Table 3. Coefficient of variation (CV) of the Peruvian Amazon pixel.

CV (%)	RED	NIR	NDVI
Directional reflectance	11.4	8.3	1.6
Current HLS BRDF normalization	9.3	6.0	1.6
Proposed BRDF normalization	7.6	4.5	1.6

and

Table 4. Coefficient of variation (CV) of a desert site in Arizona (USA).

CV (%)	RED	NIR	NDVI
Directional reflectance	2.8	2.3	6.8
Current HLS BRDF normalization	5.4	4.2	10.1
Proposed BRDF normalization	3.3	2.5	8.2

show the coefficient of variation of the two homogeneous sites considered. The forest shows a high CV in the red (11%) and the NIR (8%) directional surface reflectance. The CV reduction in both red and NIR bands is around 2% when applying the current HLS correction and 4% when applying the proposed algorithm. However, the NDVI CV remains low and constant for all surface reflectances. The desert’s CV, on the other hand, is much lower and does not show any significant change for any band or the NDVI when applying the proposed algorithm, but it does show an increase when applying the current BRDF correction of about 2% to 3%.

3.2. Spatial Evaluation of an Equatorial Region

Figure 6 shows the HLS NIR surface reflectance image. The directional reflectance (Figure 6a) shows higher values along the western part (compared to the eastern) where the VZA is larger (Figure 6c). Note that the solar azimuth angle image shows nearly constant values of 63 degrees. This means that the western part is observed in the backscattering direction, which explains the higher values observed. The current HLS correction (Figure 6b) reduces this angular effect. However, the west area still shows higher values. Finally, when applying the proposed normalization (Figure 6c) this illumination effect is minimized.

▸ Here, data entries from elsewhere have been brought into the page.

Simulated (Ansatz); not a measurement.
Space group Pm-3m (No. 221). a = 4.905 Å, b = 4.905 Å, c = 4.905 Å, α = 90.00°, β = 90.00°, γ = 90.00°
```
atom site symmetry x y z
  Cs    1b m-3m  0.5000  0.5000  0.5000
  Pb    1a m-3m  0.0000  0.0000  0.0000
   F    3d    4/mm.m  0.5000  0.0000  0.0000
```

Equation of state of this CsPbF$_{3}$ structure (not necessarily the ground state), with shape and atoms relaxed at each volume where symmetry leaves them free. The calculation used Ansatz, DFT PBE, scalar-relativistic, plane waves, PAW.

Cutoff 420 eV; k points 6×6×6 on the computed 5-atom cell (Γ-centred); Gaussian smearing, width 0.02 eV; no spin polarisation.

Figure 7 shows the transect surface reflectance versus the view zenith angle. Though there is variability through the different samples, we have added a trendline to show the angular dependency of each dataset. The directional reflectance shows the highest values and the largest slope with a p-value of 0.02, and it is followed by the current HLS BRDF normalization with a p-value of 0.08. The proposed method shows the lowest and more stable values with a slope closer to zero and a p-value of 0.31, meaning that there is no significant relationship between the corrected reflectance and the VZA. Additionally, the similar intercepts of the linear regressions show that the three datasets converge to a similar value at zero degrees observation. The analysis of the red band and NDVI (Appendix A) show similar conclusions but the directional effect is lower.

3.3. Surface Albedo Validation

We also evaluate the BRDF normalization by using the BRDF parameters to derive the surface albedo, which can be validated with field measurements. Figure 8 shows the validation of the surface albedo over (a) the SURFRAD network, (b) the OzFlux network, and (c) both networks. Each marker in the plot represents an individual Landsat 8 or Sentinel 2 overpass. OzFlux validation shows lower errors (0.015–0.016) than SURFRAD (0.020). Sentinel 2 albedo validation in SURFRAD shows an overestimation for albedos higher than 0.2. However, this is observed in a total of 5 dates in Desert Rock and may be caused by an inaccurate atmospheric correction during those dates. Nevertheless, the overestimation is included within the RMSE of the sites. Combining both networks, the surface albedo validation shows a RMSE of 0.019 for Landsat 8 and 0.018 for Sentinel 2. Figure 8d shows the result of applying the narrow to broadband equation to the directional reflectance. In this case, the errors increase to 0.028 for Landsat 8 and 0.030 for Sentinel 2. Note that an equivalent evaluation cannot be included for the current HLS BRDF normalization method because in Roy [5] it is explicitly stated that “this approach is not applicable for generation of Landsat surface albedo, which requires a full characterization of the surface BRDF”.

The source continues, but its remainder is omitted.